Franklin College: A Place Where Young People, Community and Opportunity Come Together
When we talk about community, we often think about a place.
A town. A street. A neighbourhood. The people we pass on the school run, see in the local shop or stand beside at an event.
But community is also something wider than that. It is the way people are supported. The way organisations work together. The way young people are encouraged to see what is possible. The way local businesses, schools, colleges, charities and community groups come together to create better futures.
That was at the heart of our conversation with Wendy Ellis, Principal and CEO of Franklin Sixth Form College.
Franklin is often described as a college of its community. For Wendy, that is not just a phrase. It is something that runs through the day-to-day life of the college.
“Community for us is the widest sense,” Wendy explained. “Community really extends to inclusivity.”
Franklin is a sixth form college, but its community reaches much further than one group of learners. It includes Level 2 and Level 3 students, adult learners, local schools, partner organisations, employers, staff, families and the wider education landscape across North East Lincolnshire.
For Wendy and her team, the role of the college is clear. It is to create an education environment that is right for the community it serves, and to prepare students from the moment they arrive for the moment they leave.
That preparation is not only about qualifications.
It is about confidence.
It is about belonging.
It is about helping young people understand the choices in front of them and giving them the support, experience and encouragement they need to take their next step.

A college built around belonging
One of the strongest themes from the conversation was inclusion.
Franklin supports a wide range of learners from different backgrounds and circumstances. Some students receive financial support through bursaries. Others travel long distances each day using the college bus network. Some arrive with clear ambitions. Others need time, encouragement and the right environment to understand what might be possible for them.
Wendy described Franklin as a place where learners want to come.
Not because they are being sold an idea, but because they feel something when they arrive. A sense that they are in a grown-up, respectful and supportive environment. A place that expects something of them, but also stands beside them.
“When students come here, what they experience is a grown-up environment that’s respectful, that is inclusive, that provides the breadth of opportunity from an academic and a personal and a professional development perspective,” Wendy said.
This matters.
Because when a young person feels they belong, they are more likely to show up. More likely to take part. More likely to believe they have a future worth working towards.
Wendy shared that some students travel from as far as Alford, getting on the bus at 7am to reach college. For her, that says something powerful about the environment Franklin has created.
There is something about the college that makes young people want to be there.
And in a town and wider area where we are working hard to build pride, confidence and aspiration, that matters deeply.

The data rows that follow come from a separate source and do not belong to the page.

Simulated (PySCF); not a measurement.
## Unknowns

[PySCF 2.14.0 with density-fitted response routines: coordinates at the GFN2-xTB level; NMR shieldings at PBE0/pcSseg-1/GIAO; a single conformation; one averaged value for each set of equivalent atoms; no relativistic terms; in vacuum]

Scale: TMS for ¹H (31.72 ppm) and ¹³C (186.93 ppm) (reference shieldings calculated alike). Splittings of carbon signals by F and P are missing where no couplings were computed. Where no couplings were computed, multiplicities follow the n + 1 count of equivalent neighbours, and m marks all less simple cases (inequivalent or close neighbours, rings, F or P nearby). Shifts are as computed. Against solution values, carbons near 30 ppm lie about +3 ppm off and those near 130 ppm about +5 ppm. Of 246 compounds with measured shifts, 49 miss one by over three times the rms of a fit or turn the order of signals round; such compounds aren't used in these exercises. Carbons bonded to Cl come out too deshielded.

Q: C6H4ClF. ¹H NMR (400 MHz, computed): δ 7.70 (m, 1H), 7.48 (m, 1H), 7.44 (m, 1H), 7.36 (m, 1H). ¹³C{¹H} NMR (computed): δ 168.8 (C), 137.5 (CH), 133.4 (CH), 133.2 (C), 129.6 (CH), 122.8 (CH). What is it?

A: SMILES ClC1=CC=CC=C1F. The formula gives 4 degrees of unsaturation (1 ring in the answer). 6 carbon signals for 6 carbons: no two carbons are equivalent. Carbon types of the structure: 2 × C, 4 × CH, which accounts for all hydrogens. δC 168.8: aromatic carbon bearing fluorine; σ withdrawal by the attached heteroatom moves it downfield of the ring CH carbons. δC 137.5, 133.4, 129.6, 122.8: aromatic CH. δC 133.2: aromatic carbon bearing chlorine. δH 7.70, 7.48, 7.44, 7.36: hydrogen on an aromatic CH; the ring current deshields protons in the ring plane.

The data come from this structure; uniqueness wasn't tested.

Working together, not in isolation
Another clear message from Wendy was the importance of partnership.
She reflected on how much the education landscape has changed over recent years. Where schools, colleges and post-16 providers may once have worked separately, there is now a stronger spirit of collaboration.
Franklin works with local schools, not as “feeder schools”, but as partner schools. That language matters. It reflects a different way of thinking.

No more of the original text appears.